22 October 2005

A spark, a little glowing ember, one I thought had gone extinct, but was only banked, I see now. Hope, that lovely spirit, re-enters, and I feel re-born while still in the same flesh I brought to this life.

Fall arrives. We called it autumn once, but no longer. A pity, that loss of the elegance of language.

Johnny, oh Johnny. We kicked and laughed, and smiled, red checked in the crisp Yorkshire air. So long ago, that kiss under a bronzed tree. That question, that promise, that "Oh yes, please, let's!" Old people dressed as children yet again, knowing with the knowledge of the old, yet hoping with the hearts of children, too, that this time, this time...

No need for precognition, we all knew that lovely spring day, that our dance would soon turn macabre, for did you and my brother, and your brother, and so many of our dear friends, not come home from Spain for that wedding in full knowledge of the coming storm?

Was that the night I went out on the terrace for a secret cigarette only to find dear, dearest Nigel there before me? What was I wearing, I remember it was cream coloured. Blonds should not wear cream, but it was the fashion, and so I rustled and startled him, and he put that brave smile back upon his face. He said something inconsequential, and went back into the house, leaving me to wonder what depths he'd been down to. How like me to have missed her, to have missed him, to have been impatient with both of them for their seemingly unconnected glooms. Was that the night he knew he would die never having held her?

Just before she died, not very many months before, she and I spoke, and for a moment we were two young women putting on a brave front for the troops, and I could see her in that splendid gown, a colour she and only she alone could have pulled off, surrounded by so many of our men. A sea of their wools and her the bright and beautiful bobbin in that ocean. Stupidly I asked her if she ever married her Lt., and she shook her head, and we were back in the horrid 21st century, her a paper thin and frail thing, dying, though I would not know it then. She whispered "Nigel," and I was alone again, with ghosts and shadows around me, as usual, as always.

Yours, too, Johnny my Johnny. I put my hand up to loosen the too tight collar you men always seem to favour, even now, and suddenly you were not in that lovely dinner jacket you wore so well, but a uniform.

And then you made it up from the beach, you and your men, but not through the field, and I saw you die, again, and not too very long after, I followed.

My heart, do you know what day this is? What day it really is, though they have changed the calendar, and tried to mark it last week?

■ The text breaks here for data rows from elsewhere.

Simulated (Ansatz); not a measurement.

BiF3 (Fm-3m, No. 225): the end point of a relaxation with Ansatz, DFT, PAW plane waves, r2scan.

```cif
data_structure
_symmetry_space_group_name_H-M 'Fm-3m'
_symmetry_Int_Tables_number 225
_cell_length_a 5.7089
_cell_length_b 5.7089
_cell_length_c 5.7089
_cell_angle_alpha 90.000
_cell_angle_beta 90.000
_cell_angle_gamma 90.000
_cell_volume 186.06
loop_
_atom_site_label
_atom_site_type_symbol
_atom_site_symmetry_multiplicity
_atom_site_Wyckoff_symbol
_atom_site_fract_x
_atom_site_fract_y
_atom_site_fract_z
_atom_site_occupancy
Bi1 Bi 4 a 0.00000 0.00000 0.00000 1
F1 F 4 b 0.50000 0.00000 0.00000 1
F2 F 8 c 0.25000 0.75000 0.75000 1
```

We know the truth, or do you, anymore? She had to kill the music in your heart, for it was ours, to keep you locked with her in this place, this desolation, this loss she inflicted and tried to make you believe you chose for yourself.

So many lives, my heart/my soul/my everything, so very many, and this, the last one, our last one, she is quite content to see you live in utter mediocrity if it means she will die, in this life, as your so-called wife. What evil calls that 'love'? Hers, and hers alone.

And yet...

And yet hope for a contented, peaceful, productive life, albeit without you forever now, stirs in my soul with the true arrival of autumn, and a job. Memories of you and our friends-do you read the obits on the Telegraph? I do, oh Johnny, those who outlived us are now all dying. When they are all gone, will our memory dry up and blow away like the dust from a newly opened tomb? Poor Howard, would that he had listened. But you wouldn't why should he have?

The last time you listened to me was on Thara, and for five thousand years since, you have not. What a horrid, horrid waste.

It will be soon, now. I pray that you and yours will be somehow safe, yes, even her, that hateful witch. If it will make you happy. But I hoped for that before I found out-how you did try to keep that from me, and that the one nearly if not completely unforgivable sin-that you had married again-to some utter unworthy. Besides you and my equally unforgivable brother, who knew that you had taken to wife that mis-begotton abomination?

Richard. But he was prevented from telling me, and when he realized I still did not know the Christ'mass of 2002, he rushed out of doors to vomit into the stream. I have not seen him since. I was in such a shock I walked out of his mother's clutching a tea spoon. I am afraid I misplaced it, now, and cannot return it. I think I left it by the bridge. I think. If ever you go home Johnny, do see if you can find it, and return it for me, would you please?

And then in March of 2003, my son's fiancee found out, and kindly told me. She managed to get it through my head just who you'd married, for all that Richard had got out was that you'd "got on with his life." Before he had to step outside, you see.

St. Michel calls her "Consumate evil." After I'd got the complete story out of him, and others, I had to agree.

Yet, hope floats on the depths of all souls, in God's heart, does it not? And so I wish you all well. Mostly, and always.

So take care, try and prepare. You do remember how helpful it was that we were out of Thara before the destruction, and how well set we were to render aid to those who survived? Because that one time, you listened.